What could be effect of Section 17 of Trademark Act 1999 in relation to Suit pertaining to infringement of Trademark, if the registered Trademark is a composite Trademark, comprised of various elements including Word and Device?

The subject matter Suit was filed by the Appellant on the basis of proprietary rights in the Trademark GOLD WINNER since the year 1999 in relation to their business of dhall and flour.

They also claimed to be registered proprietor of Trademark GOLD WINNER Label in class 30. Accordingly the Appellant was claiming statutory as well as common law rights in relation to Trademark GOLD WINNER Label.

The subject matter Suit was filed by the Appellant against the Respondent on the ground that Respondent was the subsequent user of trademark GOLD WINNER in relation to Dhall only since the year 2005.

However the Appellant was not able to succeed in its effort and relief was declined in the suit by the Ld. Trial Judge. Being aggrieved of the same, the Appellant filed the subject matter Appeal.

The case of the Respondent was that the same has adopted the Trademark GOLD WINNER in relation to edible oil in the year 1993.Hence the Respondent was the prior adopter of Trademark GOLD WINNER.

The Respondent, in the year 2005 extended their business in relation to Dhall as well and the same being natural business expansion, the Respondent was very much entitled to do so.

Another defence of the Respondent was that Appellants registered Trademark was a composite Trademark comprising of word GOLD WINNER, the device of a running man, the text  Trade Mark and Toor dhall and several other elements and there was no separate registration for the word mark GOLD WINNER.

Hence by virtue of Section 17 of the Trademarks Act 1999, the Appellant could not have asserted exclusive right over the word GOLD WINNER.

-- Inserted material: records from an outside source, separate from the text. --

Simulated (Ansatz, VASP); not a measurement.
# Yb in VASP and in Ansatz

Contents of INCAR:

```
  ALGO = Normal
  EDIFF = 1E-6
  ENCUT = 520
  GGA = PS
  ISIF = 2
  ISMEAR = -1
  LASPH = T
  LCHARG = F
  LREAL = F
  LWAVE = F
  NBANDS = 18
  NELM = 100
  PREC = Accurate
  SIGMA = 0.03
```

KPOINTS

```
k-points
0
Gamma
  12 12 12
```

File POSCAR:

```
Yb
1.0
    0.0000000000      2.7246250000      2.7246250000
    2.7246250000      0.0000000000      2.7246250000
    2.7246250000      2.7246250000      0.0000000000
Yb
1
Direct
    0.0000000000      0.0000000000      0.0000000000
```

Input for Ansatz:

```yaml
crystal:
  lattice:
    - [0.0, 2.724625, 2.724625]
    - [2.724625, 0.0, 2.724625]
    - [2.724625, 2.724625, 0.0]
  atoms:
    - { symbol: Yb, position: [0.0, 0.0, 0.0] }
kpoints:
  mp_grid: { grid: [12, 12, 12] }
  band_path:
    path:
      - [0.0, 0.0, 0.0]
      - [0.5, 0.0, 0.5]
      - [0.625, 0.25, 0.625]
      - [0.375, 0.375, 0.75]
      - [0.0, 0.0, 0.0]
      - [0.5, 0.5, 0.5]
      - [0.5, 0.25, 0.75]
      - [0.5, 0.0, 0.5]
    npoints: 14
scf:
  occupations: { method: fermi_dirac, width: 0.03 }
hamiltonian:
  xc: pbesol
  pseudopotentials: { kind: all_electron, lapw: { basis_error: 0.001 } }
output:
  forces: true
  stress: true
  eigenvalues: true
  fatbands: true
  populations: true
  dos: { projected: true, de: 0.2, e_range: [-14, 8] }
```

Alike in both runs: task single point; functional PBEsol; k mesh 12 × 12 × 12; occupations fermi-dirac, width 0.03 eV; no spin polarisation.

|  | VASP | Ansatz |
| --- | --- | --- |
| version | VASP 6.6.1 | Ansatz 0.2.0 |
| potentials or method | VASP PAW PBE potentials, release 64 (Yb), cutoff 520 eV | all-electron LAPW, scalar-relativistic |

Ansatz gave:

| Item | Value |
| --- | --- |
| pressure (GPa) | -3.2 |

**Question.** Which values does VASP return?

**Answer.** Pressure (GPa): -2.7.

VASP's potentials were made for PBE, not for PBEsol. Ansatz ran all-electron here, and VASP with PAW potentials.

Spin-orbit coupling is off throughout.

In order to appreciate this argument of the Respondent, Section 17 of the Trademarks Act 1999 is reproduced as under:

17. Effect Of Registration Of Parts Of A Mark:
  1. When a trade mark consists of several matters, its registration shall confer on the proprietor exclusive right to the use of the trade mark taken as a whole.
  2. Notwithstanding anything contained in sub-section (1), when a trade mark:
    1. contains any part:
      1. which is not the subject of a separate application by the proprietor for registration as a trade mark; or
      2. which is not separately registered by the proprietor as a trade mark or
    2. contains any matter which is common to the trade or is otherwise of a non-distinctive character, the registration thereof shall not confer any exclusive right in the matter forming only a part of the whole of the trade mark so registered.

From perusal of afore mentioned provision, it is apparent that if a registered is a composite label, the registered Proprietor would get right over the composite Label as a whole and can not assert exclusive right over any part of or any element of the composite label.

The Appellant sought to repel this argument by relying upon anti dissection rule, which provides that while making comparison between the two composite label trademarks, the essential feature of the Trademark has to be seen and not any part of it.

However the Honble Division Bench rejected this argument of the Appellant after observing that in the present case, the Appellant has failed to establish that the word GOLD WINNER is the most distinctive element of the Appellants Trademark.

Relief of passing off was also declined on the ground that Respondent has already developed goodwill and reputation in the market. Because of user of Respondents there was least possibility of confusion and deception in the market. Accordingly the Honble Division dismissed the Appeal.

Thus it is apparent that embargo of Section 17 of the Trademarks Act 1999 would be applicable to a composite Trademark only in case the Registered Proprietor fails in proving its any element of its composite label to be distinctive, as has been in the subject matter case.

Case Law Discussed:
S.N.R.Dhall Mill Vs Kaleesuwari Refinary Pvt. Ltd.

Order Date:26.07.2022
Case No. OSA 82 of 2021
High Court of Judicature at Madras
M Duraiswamy and Sunder Mohan , H.J.